I ordered a new MacBook Pro last Friday, which was, in itself, the culmination of many, many months of dreaming and scheming. Ordinarily, I would spend a couple paragraphs rhapsodizing about what I love about Apple computers: You know, why their Operating System is the best I've ever seen; how unbelievably great their quality is; how the MacBook Pro is, in my opinion, the gold standard for laptops; how I've wanted one for years; yada, yada, yada.
And mind you, I still may, if enough interest is shown. but I'm not here this morning to proselytize. I'm here to share some Genuinely Useful Information.
My job this week has been to monitor FedEx's overseas flights. In between this, I've managed to find time to cover events that resulted in three top-of-page-one stories for the paper I work for, so don't think I've been slacking off. But largely, my hourly routine has consisted of:
1. Check FedEx package tracking website.
2. Check actual location of FedEx cargo flights between Shanghai, Anchorage and/or Memphis.
3. Recheck FedEx package tracking website.
4. Perform the necessary time zone calculations.
5. Sigh in disappointment.
6. Go do something else to take my mind off the fact that my computer still hasn't left China.
7. Repeat.
With that kind of experience under my belt, I am proud to offer you, the reader, the benefit of what I've learned this week. To wit:
1. Shanghai, CN is not in Connecticut — I actually knew this one already, but a surprising amount of people don't. In fact, there's a blog dating back to January 2006 that includes dozens upon dozens of comments from otherwise intelligent and well-read people who were of the opinion that the CN abbreviation stood for Connecticut. In fact, a friend of mine who helped me unlock the intricacies of the FedEx delivery system initially made this same mistake himself, even though he'd had the same model computer ship from the same place three years earlier. Sadly, CN actually means China, or I would have had it by now.
2. Shanghai's airport is so far from the actual city they had to build a land rocket to take people there — To pass the the time, I decided the least I could do was learn a few things about the city where my computer had been born, so I did what any college-educated American would do: I read Wikipedia entries and watched YouTube videos. My favorite of the latter sort is a promotional video of the Pudong International Airport's high-speed maglev train. Basically, this is like the monorail that takes you to the Magic Kingdom at Walt Disney World, only it uses magnetic suspension instead of pneumatic tires, and goes 267 miles per hour instead of 30. My favorite part of the video is the train station segments. Apparently, it's someone's job to stand at attention and salute the train as it leaves and arrives.

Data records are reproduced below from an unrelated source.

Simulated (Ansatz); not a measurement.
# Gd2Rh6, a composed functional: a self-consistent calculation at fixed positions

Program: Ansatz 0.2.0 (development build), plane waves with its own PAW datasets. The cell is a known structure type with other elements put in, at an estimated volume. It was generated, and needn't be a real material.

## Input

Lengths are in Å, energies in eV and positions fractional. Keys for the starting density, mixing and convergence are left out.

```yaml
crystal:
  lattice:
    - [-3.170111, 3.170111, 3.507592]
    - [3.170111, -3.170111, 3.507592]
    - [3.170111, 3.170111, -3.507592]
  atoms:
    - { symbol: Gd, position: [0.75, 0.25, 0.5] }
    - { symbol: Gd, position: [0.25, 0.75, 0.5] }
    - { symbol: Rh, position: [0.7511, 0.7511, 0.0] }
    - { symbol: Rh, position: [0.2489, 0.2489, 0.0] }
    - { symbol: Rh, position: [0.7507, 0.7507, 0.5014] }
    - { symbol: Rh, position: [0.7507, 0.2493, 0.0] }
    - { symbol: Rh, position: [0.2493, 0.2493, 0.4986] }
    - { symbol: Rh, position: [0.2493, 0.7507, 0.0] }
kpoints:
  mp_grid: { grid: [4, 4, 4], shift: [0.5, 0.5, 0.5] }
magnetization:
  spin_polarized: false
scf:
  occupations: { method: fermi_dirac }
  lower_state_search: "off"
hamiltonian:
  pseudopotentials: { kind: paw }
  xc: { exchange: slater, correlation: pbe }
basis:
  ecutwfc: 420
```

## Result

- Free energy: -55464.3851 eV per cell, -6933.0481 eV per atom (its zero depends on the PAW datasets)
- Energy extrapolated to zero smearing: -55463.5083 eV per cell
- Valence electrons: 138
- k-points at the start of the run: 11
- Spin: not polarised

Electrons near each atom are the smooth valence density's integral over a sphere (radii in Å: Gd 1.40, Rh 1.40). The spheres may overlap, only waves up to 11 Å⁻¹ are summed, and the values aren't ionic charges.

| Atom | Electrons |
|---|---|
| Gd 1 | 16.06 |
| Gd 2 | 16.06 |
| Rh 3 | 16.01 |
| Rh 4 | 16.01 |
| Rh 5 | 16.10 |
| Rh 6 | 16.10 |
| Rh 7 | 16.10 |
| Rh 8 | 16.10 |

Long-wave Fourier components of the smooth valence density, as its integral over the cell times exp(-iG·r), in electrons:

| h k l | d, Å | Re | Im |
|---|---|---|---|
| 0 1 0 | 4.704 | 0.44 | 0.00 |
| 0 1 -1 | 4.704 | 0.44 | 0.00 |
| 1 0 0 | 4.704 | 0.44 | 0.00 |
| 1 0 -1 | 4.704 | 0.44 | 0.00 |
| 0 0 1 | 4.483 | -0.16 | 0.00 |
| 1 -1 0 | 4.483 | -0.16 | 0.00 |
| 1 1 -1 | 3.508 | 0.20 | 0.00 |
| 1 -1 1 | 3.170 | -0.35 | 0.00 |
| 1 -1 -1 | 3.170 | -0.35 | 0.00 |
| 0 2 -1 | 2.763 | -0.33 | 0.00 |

3. The FAA prefix code for Anchorage airport is amusingly close to the word "Panic" — One of the first things I learned during this interminable wait is that a great circle route between the FedEx hubs in Shanghai and Memphis bisects Anchorage, Alaska almost exactly. Not surprisingly, a lot of cargo planes go through that airport every day. The second thing I learned was that four-letter code identifying the Ted Stevens International Airport is PANC, which I will forever read now as "panic." I'm not sure that you want people planning to fly to your city to think of the word "panic" in any context, but as long as I don't actually have to fly there myself, I don't have a problem with it.
4. FedEx has black hole generators or transporters mounted on all of its aircraft — This is the only explanation for the fact that on at least one occasion, a package arrived 12 hours before it left. Even accounting for the International Date Line, I couldn't reconcile some of the time changes that my poor MacBook has gone through on its journey to me without invoking theoretical physics. I once got a ground crew "In Transit" scan on my package when I know the flight it was supposed to be on was 25,000 feet above the Bering Sea. So the only thing I could come up with was black hole-powered time field generators, or in-flight transporter booths. Of course, it could also be linked to the next, more mundane, explanation (see below).
5. In FedEx speak, "In Transit" doesn't mean it's actually moving — I used to think that "In Transit" meant "in a truck" or "on a plane." No, no. "In Transit," in FedEx parlance, apparently means "between stages." This is the only reason that a package "in transit" would take a full day to go from "arrived at FedEx facility," to "in transit," to "departed FedEx facility." Foreknowledge of this could spare the reader the experience of having his hopes of early delivery crushed like an empty beer can under a biker's boot ("What do you mean 'it just left?' The web site has had it in transit for two days.")
6. FedEx likes their packages to soak up the local atmosphere before sending them on their way — This is the only explanation for the fact that my precious MacBook Pro sat around the Shanghai airport doing nothing for two days, and the Anchorage airport for one day. And don't tell me things like "they're probably very busy," and "your package isn't the only one they have to deliver," or "If you wanted it faster, why didn't you pony up the extra $15 for priority shipping?"
7. I'm lousy at waiting — But you probably caught that by now.